Greetings,

I have table CUSTOMER:

mysql> describe CUSTOMER;
+---------------+--------------+------+-----+---------+-------+
| Field         | Type         | Null | Key | Default | Extra |
+---------------+--------------+------+-----+---------+-------+
| CUSTOMER_NUM  | char(3)      | NO   | PRI | NULL    |       |
| CUSTOMER_NAME | char(35)     | NO   |     | NULL    |       |
| STREET        | char(15)     | YES  |     | NULL    |       |
| CITY          | char(15)     | YES  |     | NULL    |       |
| STATE         | char(2)      | YES  |     | NULL    |       |
| ZIP           | char(5)      | YES  |     | NULL    |       |
| BALANCE       | decimal(8,2) | YES  | MUL | NULL    |       |
| CREDIT_LIMIT  | decimal(8,2) | YES  | MUL | NULL    |       |
| REP_NUM       | char(2)      | YES  |     | NULL    |       |
+---------------+--------------+------+-----+---------+-------+
9 rows in set (0.00 sec)

and table ORDERS;

mysql> describe ORDERS;
+--------------+---------+------+-----+---------+-------+
| Field        | Type    | Null | Key | Default | Extra |
+--------------+---------+------+-----+---------+-------+
| ORDER_NUM    | char(5) | NO   | PRI | NULL    |       |
| ORDER_DATE   | date    | YES  |     | NULL    |       |
| CUSTOMER_NUM | char(3) | YES  | MUL | NULL    |       |
+--------------+---------+------+-----+---------+-------+
3 rows in set (0.00 sec)

In Table CUSTOMER, column CUSTOMER_NUM is the Primary Key
In Table ORDERS there's also a CUSTOMER_NUM column I attempted to add an integrity constraint (A Foreign Key) to the CUSTOMER_NUM column in the ORDERS table as follows:

mysql> alter table ORDERS
    -> add foreign key (CUSTOMER_NUM) references CUSTOMER;
Query OK, 7 rows affected (0.11 sec)
Records: 7  Duplicates: 0  Warnings: 0

The command looks like it worked fine but when I intentionally try to violate the integrity constraint of the foreign key as follows (by adding a row that contains a CUSTOMER_NUM '850' that is not contained in the CUSTOMER_NUM column in the CUSTOMER table):

mysql> insert into ORDERS
    -> values
    -> ('21625', '2007-10-23', '850');
Query OK, 1 row affected (0.00 sec)

The DBMS does not complain and it let me add that row even though it violates the foreign key constraint, WHY?
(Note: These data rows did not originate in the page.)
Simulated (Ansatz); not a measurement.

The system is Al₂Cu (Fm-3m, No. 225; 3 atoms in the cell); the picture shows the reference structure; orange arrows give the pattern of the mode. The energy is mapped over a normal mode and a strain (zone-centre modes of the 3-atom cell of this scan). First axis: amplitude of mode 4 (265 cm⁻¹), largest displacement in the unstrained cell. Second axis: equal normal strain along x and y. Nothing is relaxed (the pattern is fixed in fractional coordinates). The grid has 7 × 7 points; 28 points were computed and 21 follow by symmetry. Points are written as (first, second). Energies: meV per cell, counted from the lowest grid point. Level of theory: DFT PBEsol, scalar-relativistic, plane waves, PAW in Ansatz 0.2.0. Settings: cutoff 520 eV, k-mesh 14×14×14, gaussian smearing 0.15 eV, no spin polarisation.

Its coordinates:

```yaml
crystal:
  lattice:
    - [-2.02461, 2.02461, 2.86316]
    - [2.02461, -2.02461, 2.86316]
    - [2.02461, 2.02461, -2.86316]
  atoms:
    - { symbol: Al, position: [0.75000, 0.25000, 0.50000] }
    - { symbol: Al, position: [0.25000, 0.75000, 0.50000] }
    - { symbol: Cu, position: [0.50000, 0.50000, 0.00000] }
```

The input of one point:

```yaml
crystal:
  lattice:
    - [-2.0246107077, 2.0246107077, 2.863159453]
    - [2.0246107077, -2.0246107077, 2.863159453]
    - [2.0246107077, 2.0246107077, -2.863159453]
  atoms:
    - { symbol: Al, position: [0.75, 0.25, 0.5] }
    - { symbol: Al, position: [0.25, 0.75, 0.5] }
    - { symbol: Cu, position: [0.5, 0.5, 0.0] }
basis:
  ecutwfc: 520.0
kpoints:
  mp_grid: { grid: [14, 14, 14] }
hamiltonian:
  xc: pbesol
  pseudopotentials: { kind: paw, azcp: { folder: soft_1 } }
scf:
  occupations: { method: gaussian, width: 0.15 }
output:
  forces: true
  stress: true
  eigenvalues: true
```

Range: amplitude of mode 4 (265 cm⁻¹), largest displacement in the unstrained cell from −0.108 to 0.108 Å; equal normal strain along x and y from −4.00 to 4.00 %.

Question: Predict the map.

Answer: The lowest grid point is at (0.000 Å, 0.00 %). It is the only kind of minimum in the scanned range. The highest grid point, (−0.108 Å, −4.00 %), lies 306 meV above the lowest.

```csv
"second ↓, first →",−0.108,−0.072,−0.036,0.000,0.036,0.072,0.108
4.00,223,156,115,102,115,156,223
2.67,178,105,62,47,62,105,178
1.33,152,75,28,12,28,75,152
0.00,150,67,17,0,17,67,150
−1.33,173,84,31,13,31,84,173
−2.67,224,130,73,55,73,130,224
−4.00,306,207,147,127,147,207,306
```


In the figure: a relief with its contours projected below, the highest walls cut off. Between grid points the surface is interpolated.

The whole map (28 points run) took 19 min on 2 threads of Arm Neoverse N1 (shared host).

There is no CUSTOMER_NUM = '850' in the CUSTOMER table so this should have gave an error similar to what I received in Oracle: ORA-02291:integrity constarint ... violated - parent key not found.

Make sure your tables are using InnoDB Storage engine and then try:

ALTER TABLE `ORDERS` ADD FOREIGN KEY(`CUSTOMER_NUM`) REFERENCES `CUSTOMER`(`CUSTOMER_NUM`);

Make sure your tables are using InnoDB Storage engine and then try:

ALTER TABLE `ORDERS` ADD FOREIGN KEY(`CUSTOMER_NUM`) REFERENCES `CUSTOMER`(`CUSTOMER_NUM`);

I thought Innodb is enabled by default?

Starting with version 3.23 (first released in May 12, 2001), binary and source downloads of MySQL contain InnoDB.

According to this, it says it is enabled, but still the foreign key constraint is not enforced.

mysql> show engines;
+------------+---------+------------------------------------------------------------+--------------+------+------------+
| Engine     | Support | Comment                                                    | Transactions | XA   | Savepoints |
+------------+---------+------------------------------------------------------------+--------------+------+------------+
| MRG_MYISAM | YES     | Collection of identical MyISAM tables                      | NO           | NO   | NO         |
| CSV        | YES     | CSV storage engine                                         | NO           | NO   | NO         |
| MyISAM     | DEFAULT | Default engine as of MySQL 3.23 with great performance     | NO           | NO   | NO         |
| InnoDB     | YES     | Supports transactions, row-level locking, and foreign keys | YES          | YES  | YES        |
| MEMORY     | YES     | Hash based, stored in memory, useful for temporary tables  | NO           | NO   | NO         |
+------------+---------+------------------------------------------------------------+--------------+------+------------+
5 rows in set (0.00 sec)

When you create a table, you need to specify the engine - ex:

CREATE TABLE `dbName`.`tableName` (
 ...
)
ENGINE = INNODB
CHARACTER SET utf8 COLLATE utf8_general_ci;

By default, it is MyIsam. As a matter of fact, line 7 of your post CLEARLY shows that MyISAM IS the default engine on your db server.

Your post simply confirms that your DB "supports" InnoDB IF you choose to use it on your tables, but you have to specify which engine to use on the tables. If you don't it will assume you meant MyISAM, which does NOT support constraints.

All the tables involved in the relationship constraints will need the InnoDB storage engine.

That solved the issue, thank you for all the help.
I was wondering, what would be better: setting InnoDB as the default engine or keep the default MyISAM and only set those tables that involve relationships to InnoDB?